Here’s the thing about 19th-century novels:  pleasurable though they may be, eventually you find yourself feeling strangled by the misogyny.  After growing increasingly dissatisfied with roles for women in “Far From the Madding Crowd” (1998), “Our Mutual Friend” (1998), and the full 882 pages of David Copperfield, my fixation finally bottomed out late last night with the horrifyingly bad 1997 American TV-movie version of Louisa May Alcott’s “The Inheritance” — a show so embarrassing I held my head in my hands (but I watched every minute of it, just in case).

So I turned tonight to the 1928 “Passion of Joan of Arc,” a French silent by the Danish director Carl Theodor Dreyer, starring the stunningly beatific Melle Falconetti — who looks like James Spader did in his beautiful youthful days, with that broad face, wide blue eyes, and perfect lips.  Except whereas Spader used his beauty so often in those years to evoke cruelty, Falconetti sheds tears of love for God.

There’s another reason to geek out with this film during my summer of research: it opens with a shot of someone thumbing through pages of the original testimony of Joan’s trial as it was recorded in 1435; the film covers her trial alone (and takes significant liberties with the facts, though for good effect) — so it ends up being a surprisingly textual film for archives geeks out there.  The down side of this choice is that we see all of Joan’s suffering and none of her muscular Christianity and military leadership.  So while it’s not surprising that the film can be found streaming on the website Gloria.tv (its catchphrase is “The more Catholic, the better”), it’s unsurprising to learn that it was originally censored by the Church for its portrayal of the hypocritical, corrupt leaders that oversaw Joan’s trial.

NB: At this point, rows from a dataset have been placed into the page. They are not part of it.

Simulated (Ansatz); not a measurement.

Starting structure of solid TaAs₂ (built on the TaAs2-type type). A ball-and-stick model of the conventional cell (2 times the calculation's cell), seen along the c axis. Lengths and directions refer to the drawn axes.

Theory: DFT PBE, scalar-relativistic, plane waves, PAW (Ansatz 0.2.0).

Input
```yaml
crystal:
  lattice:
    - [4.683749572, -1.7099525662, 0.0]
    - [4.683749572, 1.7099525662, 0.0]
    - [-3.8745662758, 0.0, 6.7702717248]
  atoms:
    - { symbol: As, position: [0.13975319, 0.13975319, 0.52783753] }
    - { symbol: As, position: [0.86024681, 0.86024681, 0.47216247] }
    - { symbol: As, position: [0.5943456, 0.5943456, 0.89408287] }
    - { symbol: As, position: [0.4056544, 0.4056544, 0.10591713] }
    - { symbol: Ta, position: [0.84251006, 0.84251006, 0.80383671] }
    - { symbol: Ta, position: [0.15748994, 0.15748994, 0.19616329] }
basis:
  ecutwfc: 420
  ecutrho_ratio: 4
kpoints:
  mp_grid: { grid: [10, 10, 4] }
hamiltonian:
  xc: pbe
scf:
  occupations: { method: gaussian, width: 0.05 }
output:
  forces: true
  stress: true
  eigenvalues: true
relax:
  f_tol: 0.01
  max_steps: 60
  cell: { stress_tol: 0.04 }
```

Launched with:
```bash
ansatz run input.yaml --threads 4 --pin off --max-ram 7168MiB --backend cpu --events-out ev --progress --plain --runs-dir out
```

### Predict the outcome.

With her hair clipped so close, Falconetti has an unapologetically androgynous face; devoid of any perceivable makeup and appearing to shed real tears, the 35-year-old actor holds virtually every scene as she plays the 19-year-old martyr.  I can’t remember seeing a film in which the tight close-up of its protagonist constitutes so much of the film’s narrative.  (There’s even a scene in which the priests bleed her and real blood comes spurting out of an arm, but I find via online commentary that this was the arm of an extra.)  Every shade of emotion crosses her face — pure devotional love, sudden fear that she may have been fooled by the Devil, misplaced trust in a sneaky priest, religious conviction.  It’s stunning that this was her second of only two films; she dedicated the rest of her career to the stage.  This kind of role in such an otherwise spare film — the sets are bare bones, and there are only a few exterior scenes with crowds of angry followers — must have been brutal to get right.

When the film isn’t asking us to gaze at her, it engages in a lovely bit of cinematic elegance: it gazes upward.  Sometimes toward the sky or birds lofting onto a church spire, sometimes toward a window placed high on a wall, sometimes merely toward the shadow of a window on a blank white wall with its cross-like panes.  Each time, these scenes infuse the film with religious hopefulness, even as the priests’ perfidy becomes glaring and Joan’s fate becomes ever more doomed to the stake.

I’ve got virtually no religious bones in my body, but seeing this film took me back to my weird middle-school years, when I yearned for faith (to fit in, to ease my fears of death, to find meaning in junior high…).  If I’d seen this then I would have tried to be Joan — to experience her clear-eyed certainty (and even more important, to model those beautiful expressions on her face).  Thus, I watched this film with a tangle of memories, as well as more academic thoughts about women’s long history in the church and the power of devotion to give one a life beyond wife-dom, ceaseless childbearing, and drudgery.  No wonder nuns continue to have such appeal to young girls, even now — with cinematic models such as Falconetti, Deborah Kerr, Audrey Hepburn, Jennifer Jones, and even (argh) Julie Andrews, womanhood as a religious devotee allows women an exceptionally meaningful life that doesn’t require having good hair or enough money for a dowry. 

I see that a group of film bloggers recently declared “The Passion of Joan of Arc” the best silent film ever.  I’m not sure I’m ready to go that far, but it’s worth reading about the extraordinary story of its destruction, censorship, reconstruction, and the eventual rediscovery of what they believe to be the original print.  It’s not exactly the kind of antidote to 19th-century feminine mawkishness I was expecting, but Joan of Arc’s passion is a head-clearing dose nevertheless.  Beautiful.